AR smart helmet for worksites of the future / by TI

The Daqri Smart Helmet uses augmented reality to superimpose data and work instructions in front of the wearer’s eyes so they appear as interactive floating 3D holograms.(photo grabbed from Reuters video)

(Reuters) — U.S. company Daqri wants to kick-start a new industrial revolution with its augmented reality smart helmet, saying it will help increase productivity and enable a wide range of functions, even in the most challenging environments.

Aside from being a safety hard hat, the Daqri Smart Helmet uses computer vision to recognise and decipher the wearer’s surroundings. It then overlays relevant information in real-time as floating, interactive holograms. These relay data and work instructions to the wearer through the protective visor; all the while keeping their hands free and attention focused on the task.

“What it gives the wearer is a holographic overlay on top of the world which they’re seeing through the transparent visor on the helmet. So, if you’re looking at something, if you’re trying to do something, it superimposes potentially data, relevant work instructions, contextual information about what you’re actually working on; in front of your eyes,” Daqri’s Paul Sweeney told Reuters.

Augmented reality (AR) has generally struggled to find its place away from video games, such as the popular smartphone-based Pokemon GO. Alphabet Inc.’s much-heralded Google Glass gadget was greeted with enthusiasm among tech aficionados when it was first unveiled in 2012. But the device, which allows users to access e-mail messages on its eye-level screen and to record video with a tiny camera, quickly ran into problems. Some mocked its awkward appearance, while others expressed concern it could be used to make video recordings surreptitiously. Google stopped selling Glass to consumers in 2015.

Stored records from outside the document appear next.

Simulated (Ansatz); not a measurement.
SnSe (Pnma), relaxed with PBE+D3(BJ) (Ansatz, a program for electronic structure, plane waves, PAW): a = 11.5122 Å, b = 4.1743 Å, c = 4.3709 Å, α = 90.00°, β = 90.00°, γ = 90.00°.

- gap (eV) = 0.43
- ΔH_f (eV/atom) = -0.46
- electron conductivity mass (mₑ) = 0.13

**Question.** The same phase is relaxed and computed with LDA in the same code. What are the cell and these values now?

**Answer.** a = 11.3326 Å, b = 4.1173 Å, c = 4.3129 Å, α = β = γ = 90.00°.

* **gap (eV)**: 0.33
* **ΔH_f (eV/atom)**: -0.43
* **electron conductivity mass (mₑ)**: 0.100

However, Daqri says focusing AR technology to specific industries elevates it from a novelty into a viable tool.

“You can see where walls would go, you can see where electrical utilities will route through the building, see where water pipes will run. And, therefore, understand in context exactly what’s going to go where. And the power of that is potentially saving millions of dollars in cost overruns, the need to re-work different pieces of work during the actual construction phase itself. It also greatly simplifies the compliance part of the project where you can guarantee you’ve built to plan for the actual customer,” said Sweeney.

Two years in development, the Smart Helmet weighs slightly more than a kilo (approx. 2.2 lbs) with a battery life of four hours, though Sweeney said this can be changed quickly. He said: “We have the ability to swap out a battery mid-shift without any loss of performance. The concept is that this will be a tool that the worker wears for their full working day.”

Sweeney added that the firm has a number of “early engagements” within the mining sector, but declined to name any specific clients.

Rob Quigley, solutions development lead at Daqri, said the smart helmet is packed with state-of-the-art technology: “You have a lens either side so we can do stereoscopic vision, so that means the worker actually sees digital content in 3D in stereo as they move round their environment. We have a temperature camera, we have depth camera, we have a forward-facing fish-eye lens camera for computer vision. And we have the Intel LR200 for taking video and pictures as well as some depth-sensing capabilities.”

To acknowledge a message that pops up in-vision or to select a different application, the wearer simply moves their head until a pointer hovers over the desired holographic button. Pausing for a moment ‘clicks’ the button to activate it.

“It’s the equivalent to your mouse-click in augmented reality. And as you look at different digital content it’s a way to interact with it – to open up a new application or to close one or to open up some data-visualisation application or something like that, or to acknowledge a work instruction step and proceed to the next one,” added Quigley.

Daqri launched a developer edition of its helmet in October 2016, costing $15,000 USD. This includes a software suite to create content, for which the company will also provide training. The full production version is due for release later this year, though no price has been announced.